OT: Adopt-a-Cat Month 2010
Reverting briefly to Catsignal’s original province, June is American Humane’s Adopt-A-Cat Month. Yes, this almost couldn’t be posted any later, but any time is a good time to adopt a cat.
The best writers have loved cats. Monica Wood in The Pocket Muse: Ideas and Inspirations for Writing gives us this list of literary cat lovers: T.S. Eliot, William Butler Yeats, Christina Rossetti, John Keats, J.R.R. Tolkien, Mark Twain, Christopher Smart, Marianne Moore, Ernest Hemingway, Oscar Wilde, Doris Lessing, Rita Mae Brown, Carolyn Chute, and Nuala O’Faolain. So if you want to write seriously you should consider adopting a cat.
Wanting to be a good writer isn’t enough, of course. You must determine if a cat is right for you. Go through the checklist and make sure you’re on board.
Bringing a pet into your home must not be a frivolous matter; this is a life you would be trifling with. You must adopt a pet with the firm conviction that it is a lifetime commitment. Determine you will be the best pet lover ever for the whole length of the pet’s life, or don’t do it.
“How we behave toward cats here below determines our status in heaven.”
— Robert A. Heinlein
Protect Your Pets from 4th of July Dangers
Leaning once again on the cat side of catsignal, another big holiday is coming right up. While fireworks and big gatherings can be fun for humans, it’s another story entirely for our companion animals.
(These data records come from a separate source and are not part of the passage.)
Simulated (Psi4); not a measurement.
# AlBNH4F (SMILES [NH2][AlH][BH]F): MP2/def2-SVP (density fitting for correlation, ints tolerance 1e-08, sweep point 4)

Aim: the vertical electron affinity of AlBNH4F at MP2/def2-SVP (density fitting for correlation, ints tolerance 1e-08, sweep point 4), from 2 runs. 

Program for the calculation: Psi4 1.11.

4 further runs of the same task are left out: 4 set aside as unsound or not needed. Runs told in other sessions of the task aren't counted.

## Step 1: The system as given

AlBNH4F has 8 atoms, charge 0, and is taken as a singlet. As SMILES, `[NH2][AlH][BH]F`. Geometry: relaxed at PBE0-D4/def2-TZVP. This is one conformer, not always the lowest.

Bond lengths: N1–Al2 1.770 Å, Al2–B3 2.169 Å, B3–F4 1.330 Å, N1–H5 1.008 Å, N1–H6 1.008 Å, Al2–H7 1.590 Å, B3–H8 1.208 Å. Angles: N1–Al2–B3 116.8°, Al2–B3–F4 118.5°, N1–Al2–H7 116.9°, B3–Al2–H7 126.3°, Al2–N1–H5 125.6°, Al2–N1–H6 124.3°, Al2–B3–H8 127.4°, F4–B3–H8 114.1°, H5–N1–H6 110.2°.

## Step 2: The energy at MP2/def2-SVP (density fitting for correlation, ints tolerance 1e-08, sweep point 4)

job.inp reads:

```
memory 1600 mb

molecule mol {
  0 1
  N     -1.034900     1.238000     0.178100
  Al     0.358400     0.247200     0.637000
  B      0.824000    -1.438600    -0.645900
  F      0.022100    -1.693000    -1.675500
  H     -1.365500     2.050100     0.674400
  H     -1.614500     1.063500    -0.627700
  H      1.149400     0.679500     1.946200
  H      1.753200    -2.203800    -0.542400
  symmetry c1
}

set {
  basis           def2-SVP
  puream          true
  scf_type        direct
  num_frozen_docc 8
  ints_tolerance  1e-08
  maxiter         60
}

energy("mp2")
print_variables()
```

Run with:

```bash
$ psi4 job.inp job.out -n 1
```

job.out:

As they so often do, the good folks at the Humane Society of the United States have placed the common sense of the subject in terms so plain and firm that all I need to do is link to it and you can read there how to keep your pets safe and happy this Independence Day weekend. Go for it.
Remembering Archie
We are storytelling creatures, we humans. Our sentience notices our mortality and mixes with our fear and so we tell ourselves lots of stories about death.
We tell ourselves that the unjust are eternally punished in either darkness or flame. This is especially popular if the unjust are beyond our reach in this life.
Even more important: to stave off our personal dread of the trip each of us must take alone to Hamlet’s undiscovered country, or to console ourselves that the parting we now make with a loved one is not final, we tell stories about a Valhalla or a Heaven, where we and those we love will yet live and enjoy peace and plenty.
When a beloved pet dies, we may tell ourselves a story about how our furry family member has crossed Rainbow Bridge.
As a storyteller, I could probably come up with something good along these lines. But my stories would be no less wish fulfillment than these others. I am increasingly convinced that the only stories to be told at such a time, the only true stories, are those the mourners hold in still-living memory.
Today, I mourn, and I think this is no time for other stories or for the flights of fancy I create.
The more-than-year-long run of one new piece of fiction a week ends here. Grim, tearful reality now rules as we grieve for a wonderful little dog we knew for almost two years. Perhaps there will be more to say about this later; perhaps the stories I hold of him will work their way into other stories that will then be more true because of the sharing. And perhaps we’ll get back on track next week. For now…
how empty the yard
without him -
our well-loved Archie
The 4th and your pets
Leaning toward the cat side of Catsignal today, I want to remind everyone to take special care of their pets on this holiday.
The ASPCA has a list of things to keep in mind to protect your companion animals as you celebrate. Make it a happy Independence Day for you and your four-footed friends.
And maybe, just maybe, give a little thought to what the Declaration of Independence says about tyranny and the reasons why we formed our own country.